A formateur (French for someone who forms, who constitutes) is a politician who is appointed to lead the formation of a coalition government, after either a general election or the collapse of a previous government. The role of the formateur is especially important in the politics of Belgium, the Netherlands, Luxembourg, Italy, Israel and the Czech Republic. These countries have a parliamentary system, where the executive is elected by the legislature. They also use proportional representation for elections to parliament, and have a multiparty system that makes it improbable for one party to win an outright majority. There may be several combinations of parties which might form a coalition. The Formateur is traditionally appointed by the head of state but in the Netherlands that became the right of the Speaker of the Lower house ('president of the Second Chamber') in the early 21st century.
The formateur most often comes from the largest party in the future coalition (although an even larger party may remain in the opposition) and generally becomes the new head of government if the formation succeeds. Under a constitutional monarchy this appointment may be a reserve power of the monarch, and remains one of the rare moments when a mostly ceremonial monarch may play a significant political role.
The formateur's work may be preceded by one or more informateurs, also appointed by the same authority as the formateur. The informateur is not expected to finalize a coalition, but attempts to find enough points of agreement to identify a likely coalition, from which a formateur is then selected to conclude a political program and compose a cabinet, usually headed by himself. The informateur should be someone not otherwise considered for ministerial office, although some do obtain a portfolio in the future government. The role is often filled by a retired statesperson of some stature, often a former government minister or party leader.
These positions are usually not described in any statute, but they tend to become part of political tradition. Informateurs have become customary in Belgium and the Netherlands since the 1950s.
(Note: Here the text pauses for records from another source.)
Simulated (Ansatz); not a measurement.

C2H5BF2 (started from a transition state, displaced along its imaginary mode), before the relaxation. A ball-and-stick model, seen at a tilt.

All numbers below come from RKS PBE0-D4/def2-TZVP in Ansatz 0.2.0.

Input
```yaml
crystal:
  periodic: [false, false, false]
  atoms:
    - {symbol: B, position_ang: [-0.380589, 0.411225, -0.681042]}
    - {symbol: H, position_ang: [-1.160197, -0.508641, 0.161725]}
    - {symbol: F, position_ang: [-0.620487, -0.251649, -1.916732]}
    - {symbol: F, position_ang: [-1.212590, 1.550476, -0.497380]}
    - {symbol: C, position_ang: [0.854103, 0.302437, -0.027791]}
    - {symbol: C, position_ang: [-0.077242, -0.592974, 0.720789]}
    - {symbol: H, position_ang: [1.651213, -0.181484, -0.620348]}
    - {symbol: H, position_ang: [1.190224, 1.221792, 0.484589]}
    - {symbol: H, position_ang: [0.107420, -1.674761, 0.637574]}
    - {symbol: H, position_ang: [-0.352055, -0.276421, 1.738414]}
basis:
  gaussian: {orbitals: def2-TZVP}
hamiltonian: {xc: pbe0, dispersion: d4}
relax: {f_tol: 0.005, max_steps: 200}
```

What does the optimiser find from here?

In Belgian political parties, nearly identical political ideologies are represented by distinct parties for each language. This may lead to coalitions of four or more parties. The post of informateur became too prestigious to risk failure, so new terms for essentially the same task were introduced, such as "royal mediator" and "explorer" after the 2007 Belgian government formation failed for months to produce a clear prospect for a majority, and "preformateur" (presumed to succeed himself as formateur and PM if successful) after the 2010 federal elections. The job can even be shared by two conjoint (In)Formateurs, e.g. a Flemish and a Francophone one.
In the Netherlands, the coalition usually comprises two or three parties. Ever since the Netherlands adopted proportional representation in 1918, no party has even come close to winning an outright majority in the House of Representatives. Thus, the formation process is at least as, if not more, important than the election itself.
The informateur, who researches the possible coalition options before a new cabinet is formed, is often a veteran politician, member of the Senate or Council of State. Often the informateur presides over talks with possible coalition partners, leading to a communal program, the coalition agreement. Sometimes, after the formation of a cabinet, the informateur becomes a minister. Piet Hein Donner was the informateur of the First Balkenende cabinet, and afterwards became Minister of Justice.
Once the informateur has found a potentially successful coalition, he goes back to the monarch, who appoints a formateur, who presides over the talks about the ministerial positions that are held between the parties that have already established a regeerakkoord. Once the details are finalized, the formateur is ready to accept a formal invitation to become prime minister. Jan Peter Balkenende was the formateur of the Second Balkenende cabinet.
In provincial and municipal politics, a formateur can also be appointed. In the past, the negotiations were led by the largest party; but especially in tough negotiations, a formateur is appointed to be a "chairman" during the negotiations which is somewhat more neutral. The difference with a formateur on national level is that this local formateur does not report to the king, but to the mayor (municipal) or the King's Commissioner (provincial).